On the other hand, the other option is that matter receives consciousness as a kind external field (for want of a better word; consciousness might still be something radically different from any more familiar field). This definitely does allow for woo-woo, and makes it even less clear what consciousness is. Do each of our minds somehow exist separately in this literal field of dreams, or are they only disentangled by the brain ? What about memories ? We know, weirdly, that in some animals memories are not shared in different regions of the brain, but more on this later.

(In all this, however much hyperbole I might employ, however much I might dismiss ideas as madder than a bagful of mad clams that have just escaped from the Insane Asylum For Mad Clams, I can't be absolutely certain of anything. I'm just giving you my personal preferences, is all.)

That's my view then. Our brain (somehow) creates our mind (whatever that is) which interacts only with our own brain. That's what I mean when I talk abut free will : my thoughts control my actions but nothing else; they are not merely illusory products of electrochemical process in my nervous system. This is a full-throated view of free will without any magic at all. Oh, you can add in some magical sparkly stuff if you want - I won't stop you, you might even be right - it's just not necessary to do so. 


Locke's answer

But what about poor Locke ? Much like Mad Max in Fury Road, he's almost at risk of becoming a sidekick in his own post.

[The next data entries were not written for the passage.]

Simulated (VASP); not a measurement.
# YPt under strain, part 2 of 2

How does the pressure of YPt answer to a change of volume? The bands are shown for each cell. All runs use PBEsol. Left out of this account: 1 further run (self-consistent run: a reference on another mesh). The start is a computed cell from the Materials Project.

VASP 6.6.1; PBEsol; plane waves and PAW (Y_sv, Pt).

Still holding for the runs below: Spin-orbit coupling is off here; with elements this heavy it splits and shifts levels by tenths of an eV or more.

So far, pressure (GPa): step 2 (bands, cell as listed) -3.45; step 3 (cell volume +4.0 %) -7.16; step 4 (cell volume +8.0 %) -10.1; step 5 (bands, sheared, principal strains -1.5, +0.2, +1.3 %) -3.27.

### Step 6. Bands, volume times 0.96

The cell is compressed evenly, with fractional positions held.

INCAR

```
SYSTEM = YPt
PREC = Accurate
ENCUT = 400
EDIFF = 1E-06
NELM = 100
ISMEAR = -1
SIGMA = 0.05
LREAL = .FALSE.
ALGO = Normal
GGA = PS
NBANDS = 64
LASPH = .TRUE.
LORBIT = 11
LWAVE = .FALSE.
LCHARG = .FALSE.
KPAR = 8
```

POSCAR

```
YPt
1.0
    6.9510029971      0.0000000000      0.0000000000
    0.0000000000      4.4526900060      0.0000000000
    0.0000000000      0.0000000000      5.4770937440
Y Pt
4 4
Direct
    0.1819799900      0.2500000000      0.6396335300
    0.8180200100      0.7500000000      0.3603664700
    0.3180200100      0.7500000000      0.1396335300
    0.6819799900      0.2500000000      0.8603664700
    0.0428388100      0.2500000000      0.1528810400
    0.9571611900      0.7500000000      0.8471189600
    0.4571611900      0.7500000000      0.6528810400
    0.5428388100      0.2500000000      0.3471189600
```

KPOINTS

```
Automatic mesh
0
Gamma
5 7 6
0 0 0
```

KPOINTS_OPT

Since he was writing a magisterial treatise on knowledge and not a blog post, Locke carefully spelt out just what he meant by "free" and "will". The "will" aspect of the problem appears to be clear enough :

This power which the mind has thus to order the consideration of any idea, or the forbearing to consider it; or to prefer the motion of any part of the body to its rest, and vice-versa, in any particular instance, is that which call the Will. The actual exercise of that power, by directing any particular action, or its forbearance, is that which we call volition or willing.

So the will is just our capacity to try and make choices. Not the process of enacting the choice itself, because we could be in a straightjacket or paralysed or something. Which brings in the "free" part :

So far as a man has power to think or not to think, to move or not to move, according to the preference or direction of his own mind, so far is a man free.

Well, this is easy ! Free will is simply our capacity to make choices according to our own thoughts. Locke elaborates that not every action we take happens as a result of this. As a tennis ball, he says, has no preferences for choosing anything, so sometimes we might accidentally hit our friends without meaning to. Best to say away from Locke during tennis then, but the point is clear.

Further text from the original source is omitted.